It was exhilarating and nerve racking at the same time. Pressing the right buttons was crucial and it was vital that everything was pitch perfect. I knew it would be fun, but I also knew it might be the last time I’ll ever do it. I really didn’t want to take any chances and botch this one time event in my life. I knew if I did, my confidence might evaporate like milk and cookies on Christmas eve.
Was it good? That my dear readers, will always remain the unanswered question. For the measure of greatness is based solely on an opinion of the receiver of your efforts. You might think you’re the bomb, and that the King will need to take advise from you, whilst in reality you suck like a brand new vacuum cleaner. You’ll never really know, but is that important? Do we really care if we’re good or bad? Is it not the process that’s gratifying instead of the final result?
I was invited as a co-author of an amazing blog: The official How to blog. (Damn I wish I came up with that name) I was really shocked to be invited and the invitation took a while to sink in. The wife, called me three times and rushed into our study concerned that I might have finally gotten that square eyes-condition she’s been threatening me with lately. Shock eventually gave way to surprise and then to appreciation. The fact that someone out there wants me to post on their site is quite the compliment, don’t you think? But that’s where it had to stop, for appreciation can turn into vanity in milli-seconds. Yes, that feeling of being on top of the world, only to find yourself drowning, clinging to a door in icy water, a mere two hours later.
I suddenly had an irrational fear to post. Do I really need a new audience? Why would I want to leave my safe haven, where I know some people like me? The reply came quickly, echoing loudly in the empty corners of my mind. Sometimes we have to. Sometimes we need to challenge ourselves. Sometimes we need to do new things. Sometimes we have to stand naked on a stage and face the possibility of being pelted with heaps of rotten fruit.

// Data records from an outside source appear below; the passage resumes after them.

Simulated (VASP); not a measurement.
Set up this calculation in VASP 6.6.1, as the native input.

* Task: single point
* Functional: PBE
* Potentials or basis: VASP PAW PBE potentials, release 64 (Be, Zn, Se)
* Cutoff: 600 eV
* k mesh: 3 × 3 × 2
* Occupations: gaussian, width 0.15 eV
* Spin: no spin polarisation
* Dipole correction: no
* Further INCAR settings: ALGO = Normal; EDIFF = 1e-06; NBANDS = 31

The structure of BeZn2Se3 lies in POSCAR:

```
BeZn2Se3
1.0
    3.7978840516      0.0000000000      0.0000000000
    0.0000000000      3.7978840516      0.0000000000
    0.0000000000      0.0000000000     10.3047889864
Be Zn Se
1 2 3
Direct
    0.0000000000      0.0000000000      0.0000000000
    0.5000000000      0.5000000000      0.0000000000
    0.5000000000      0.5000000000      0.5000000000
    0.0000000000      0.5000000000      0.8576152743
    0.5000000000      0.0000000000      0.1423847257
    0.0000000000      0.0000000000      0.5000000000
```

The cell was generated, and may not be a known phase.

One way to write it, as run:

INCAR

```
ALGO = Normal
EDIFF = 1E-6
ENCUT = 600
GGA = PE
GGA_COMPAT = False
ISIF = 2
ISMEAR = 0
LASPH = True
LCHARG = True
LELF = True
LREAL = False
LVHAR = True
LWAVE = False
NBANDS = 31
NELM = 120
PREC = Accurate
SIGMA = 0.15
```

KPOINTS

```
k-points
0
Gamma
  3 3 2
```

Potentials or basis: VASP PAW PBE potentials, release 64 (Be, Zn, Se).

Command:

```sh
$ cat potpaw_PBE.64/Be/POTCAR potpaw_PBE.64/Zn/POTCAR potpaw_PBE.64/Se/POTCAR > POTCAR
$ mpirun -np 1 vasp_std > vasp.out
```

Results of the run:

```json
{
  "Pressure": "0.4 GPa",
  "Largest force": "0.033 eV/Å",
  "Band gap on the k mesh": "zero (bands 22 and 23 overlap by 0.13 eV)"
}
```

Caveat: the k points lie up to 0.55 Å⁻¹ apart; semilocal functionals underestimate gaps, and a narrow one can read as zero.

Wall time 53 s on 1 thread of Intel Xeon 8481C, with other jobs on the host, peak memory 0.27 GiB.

So I took the plunge and posted. I took the risk of being arrested by the Humour cops of the blogosphere for being mediocre and unfunny. I just love to write. Must admit when I finally got my shit together, I still jumped with a parachute. A reworked, previous post parachute. I was hoping the landing would be softer.
In the flurry of writing this piece, I apologize for those who might have expected a detailed point-by-point report on some other first time event in my life, but please note it’s a blog for my kids, and I’m not sure if they would want to know every first thing that occurred in my life. Besides I couldn’t help myself, as I was watching the whole season 3 of Game Of Thrones in two days. The result of this overload is that one does expect some arbitrary sexual reference in any conversation you might have, even with yourself. But that is the only downfall for exposing myself to some mind-blowing television.